Armenians—the vast majority of whom are Christians—say that as many as 1.5 million Armenians were systematically killed during World War I in today’s eastern Turkey, which was then part of the Ottoman Empire.
A number of countries officially recognize the killings as genocide. But Turkey contests Armenian claims about the scale of losses; it argues that hundreds of thousands actually died in warfare and famine, and that many Turks were also killed by Armenians. Turkey argues that the question of genocide should be left to historians rather than politicians.
Pope Francis said Sunday that “it is necessary, and indeed a duty,” to “recall the centenary of that tragic event, that immense and senseless slaughter whose cruelty your forbears had to endure…Concealing or denying evil is like allowing a wound to keep bleeding without bandaging it.”

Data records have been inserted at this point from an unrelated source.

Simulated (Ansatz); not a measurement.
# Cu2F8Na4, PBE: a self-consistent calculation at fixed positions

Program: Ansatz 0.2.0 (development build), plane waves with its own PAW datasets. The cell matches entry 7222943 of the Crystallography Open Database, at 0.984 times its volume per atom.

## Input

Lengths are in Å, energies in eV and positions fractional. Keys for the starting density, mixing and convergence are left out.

Turkey accused the Vatican of using history for political aims: by singling out Armenians and not mentioning all lost lives in Anatolia during World War I. Prime Minister Ahmet Davutoglu said the comments were “not fitting of the Pope.”
“The Pope’s declaration, divorced from historical and legal facts, is unacceptable. Religious posts are not positions to stoke hatred and grudges on baseless claims,” Turkish Foreign Minister Mevlut Cavusoglu said in a message from his official Twitter account.
Pope Francis, left, is greeted by Karekin II, head of the Armenian Apostolic Church, at a mass on Sunday. ENLARGE
Pope Francis, left, is greeted by Karekin II, head of the Armenian Apostolic Church, at a mass on Sunday. PHOTO: GREGORIO BORGIA/ASSOCIATED PRESS
It wasn’t the first time a pope has called the 1915 deaths genocide. Pope Francis, in referring to “the first genocide of the 20th century,” was quoting a 2001 common declaration by Pope John Paul II and Catholicos Karekin II, head of the Armenian Apostolic Church, who was also present at Sunday’s Mass, along with Armenian President Serzh Sargsyan.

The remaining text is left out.